Archbishop asks Catholics to pray and ignore disinformation spread throughout the war

Published: February 26, 2024   
OSV News photo/Bob Roller
Metropolitan Archbishop Borys A. Gudziak of the Ukrainian Catholic Archeparchy of Philadelphia speaks during the National Catholic Prayer Breakfast in Washington March 14, 2023.

As Russia's full-scale invasion of Ukraine reaches the two-year mark Feb. 24, OSV News sat down with Metropolitan Archbishop Borys A. Gudziak of the Ukrainian Catholic Archeparchy of Philadelphia, who recently returned from his latest visit to Ukraine, for his insights on the war.

This interview has been edited for length and clarity.


OSV News: After two years of full-scale invasion and 10 years of aggression by Russia, how would you describe the overall outlook of the Ukrainian people?

Archbishop Gudziak: It's really quite amazing, because there's so much devastation, there's so much death, there's so much displacement, and yet the people are pretty clear in their resolve. ... There are principles we have to defend, and we really don't have any choice, because wherever there is Russian occupation, there is genocide. So, if we don't defend ourselves, we'll be killed.

We know we have to get the job done. We need help to get that job done, but we know nobody is going to send troops to help us in Ukraine.

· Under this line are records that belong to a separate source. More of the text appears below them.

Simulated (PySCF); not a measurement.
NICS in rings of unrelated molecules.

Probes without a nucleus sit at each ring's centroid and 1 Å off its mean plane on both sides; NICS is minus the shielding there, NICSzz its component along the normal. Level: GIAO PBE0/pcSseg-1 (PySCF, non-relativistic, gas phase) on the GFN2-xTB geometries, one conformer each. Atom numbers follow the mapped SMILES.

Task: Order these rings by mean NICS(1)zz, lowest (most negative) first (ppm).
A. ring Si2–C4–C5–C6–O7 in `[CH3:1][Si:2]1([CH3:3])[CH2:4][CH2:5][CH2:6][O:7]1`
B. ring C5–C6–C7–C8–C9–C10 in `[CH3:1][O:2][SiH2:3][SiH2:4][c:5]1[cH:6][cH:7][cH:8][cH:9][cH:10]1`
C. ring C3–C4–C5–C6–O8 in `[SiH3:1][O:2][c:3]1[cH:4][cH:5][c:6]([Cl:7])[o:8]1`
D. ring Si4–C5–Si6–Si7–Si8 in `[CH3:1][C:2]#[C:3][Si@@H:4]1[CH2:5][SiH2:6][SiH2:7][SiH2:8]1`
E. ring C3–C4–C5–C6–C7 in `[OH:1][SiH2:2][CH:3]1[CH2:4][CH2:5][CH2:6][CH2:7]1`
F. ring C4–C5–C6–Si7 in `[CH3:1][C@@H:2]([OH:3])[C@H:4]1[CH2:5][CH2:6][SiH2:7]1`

We gave up our nuclear arsenal unilaterally in 1994 (under the Budapest Memorandum), receiving security pledges and guarantees from the United States, Great Britain and Russia, who (promised) not only to not invade or demonstrate aggression, but to not even use economic power to shake the sovereignty or independence of Ukraine. ... You had the global community applauding the first nuclear disarmament.

(But now) Ukraine's territorial integrity, its sovereignty has been violated brutally. Ukrainians realize they have to defend themselves and they will do so.


OSV News: How does the current war fit into the long record of Russian aggression against Ukraine and, in particular, the Ukrainian Greek Catholic Church?

Archbishop Gudziak: It's the present image of what happened in Bucha, Irpin, Borodyanka, Mariupol (sites of recent Russian mass atrocities in Ukraine). But it's also the history. There were ... millions killed by wars, genocide and genocidal policies like the Holodomor or the Holocaust.

All of this at the hands, in one form or another, of totalitarian powers, or wars that were generated by empires.

(Russian President Vladimir) Putin has said there is no such thing really as Ukraine, there isn't a separate independent Ukrainian people, (and) the Ukrainian language is just a dialect. All of that will be erased, and it's not a question of hypothesis.

The Ukrainian Catholic Church gets eradicated as a legal, visible entity every time there's a Russian occupation. It happened in the 18th century. It happened a few times in the 19th century as the Russian Empire grew or consolidated its hold on territory after the partitions of Poland. The Tsarists ... came to Lviv (and) arrested and deported the head of the Ukrainian Catholic Church to Russia. The Soviets did it in the 20th century. And now we see it (happening) in the occupied territories.


OSV News: What can Catholics do to support Ukraine at this moment?

Archbishop Gudziak: First of all, we should pray. The Lord is the Lord of history. ... And I've seen too many miracles. Our Church was illegal for 45 years ... it was decimated. Today, 35 years later, there are 3,000 priests again, and we have the youngest episcopacy and clergy in the world.

Second, be informed. There's a lot of disinformation. Ukrainians are very grateful to all who pray, who advocate and who help. There's a special respect for America. (Ukrainians are) going to fight and defend God-given principles, God-given dignity, so that our children and grandchildren don't have to suffer. ... We have to stop (Russia's aggression), no matter what the cost.